While at my last riding lesson, my instructor said something about horses that really intrigued me. “Something different captures their imaginations,” she said, and I couldn’t help but laugh at the brilliance of it.
This is definitely true. For as big an animal as horses are, they’ll spook at anything and everything that’s different. Plastic bags blowing through the field, their own reflections in dark windows, or even something familiar that’s been moved out of place. They certainly have to have active imaginations to think that all of these small, inanimate objects are going to hurt something so large and strong.
The statement makes me wonder, though, what exactly goes on in a horse’s head. Or any animal’s head, for that matter. Do they imagine the same way humans do? Do they dream of adventure and wish that they could be a part of it, like I do?
Humans expose themselves to the idea of adventure through media, and books are the only reason that I know anything about fantasy and magic and have the ability to imagine those far-off worlds. Yet, we were the ones who came up with that. We take inspiration from things we feel and the things we see around us, and then we make these fantastic stories out of them. So why can’t animals do the same?
Horses, cats, dogs–these animals are so close to humans and so we can easily see how intelligent they are. I’d like to think that my beloved kitty has the power to imagine tales that inspire her. I’d love to know what lies behind her thoughtful eyes while she stares into space. It’s the same look I get when I’m thinking up something grand, after all.
Maybe they don’t even imagine anything that follows a plot, like humans do. Maybe what they imagine is much more rudimentary, just the raw feelings and emotions that are the building blocks of great stories. I’d be willing to believe this, and I’d be willing to bet that any such feelings and emotions an animal can imagine are much stronger than those that we feel on a regular basis. Animals don’t need to worry about the complications of words, so I think they’d have a much easier time getting to the stuff that matters: the heart of the adventure.

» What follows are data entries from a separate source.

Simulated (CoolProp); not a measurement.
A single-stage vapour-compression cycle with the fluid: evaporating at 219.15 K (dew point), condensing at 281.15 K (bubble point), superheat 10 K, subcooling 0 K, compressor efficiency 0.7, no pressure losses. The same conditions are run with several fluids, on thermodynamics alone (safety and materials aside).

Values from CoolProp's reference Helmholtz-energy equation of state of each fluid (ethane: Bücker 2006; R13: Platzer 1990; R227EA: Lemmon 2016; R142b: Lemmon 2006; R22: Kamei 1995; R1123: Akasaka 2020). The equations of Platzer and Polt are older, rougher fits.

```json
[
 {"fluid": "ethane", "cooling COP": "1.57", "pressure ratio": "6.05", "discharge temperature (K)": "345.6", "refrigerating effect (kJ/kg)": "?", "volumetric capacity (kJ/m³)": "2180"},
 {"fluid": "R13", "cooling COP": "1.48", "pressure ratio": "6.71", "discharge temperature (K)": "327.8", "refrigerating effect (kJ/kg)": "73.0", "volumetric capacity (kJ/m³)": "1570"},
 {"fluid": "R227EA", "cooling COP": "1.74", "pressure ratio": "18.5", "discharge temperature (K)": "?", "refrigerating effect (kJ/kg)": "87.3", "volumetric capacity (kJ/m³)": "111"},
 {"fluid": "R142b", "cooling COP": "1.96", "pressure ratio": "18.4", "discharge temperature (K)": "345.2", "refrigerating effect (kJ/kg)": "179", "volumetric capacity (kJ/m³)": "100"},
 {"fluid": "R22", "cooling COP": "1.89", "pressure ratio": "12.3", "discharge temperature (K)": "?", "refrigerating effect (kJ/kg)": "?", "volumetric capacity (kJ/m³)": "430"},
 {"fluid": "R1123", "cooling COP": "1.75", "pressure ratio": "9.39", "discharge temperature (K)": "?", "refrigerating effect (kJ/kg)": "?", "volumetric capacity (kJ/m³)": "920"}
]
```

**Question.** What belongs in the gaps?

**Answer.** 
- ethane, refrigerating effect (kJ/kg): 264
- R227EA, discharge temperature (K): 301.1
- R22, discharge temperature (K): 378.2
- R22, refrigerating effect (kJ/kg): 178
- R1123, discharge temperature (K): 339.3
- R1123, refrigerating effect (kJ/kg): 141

I don’t think I’ll ever know the secrets that rest just beyond an animal’s eyes, but I find it fun to imagine. And I can’t help but wonder: What on earth does my cat think about me?
If an animal you love could tell you what he or she is thinking, what do you think he or she would say? Are there any moments in your life when, without the need for words, you know exactly what’s going on in his or her head?
May your animal friends always keep their minds open and their mouths closed.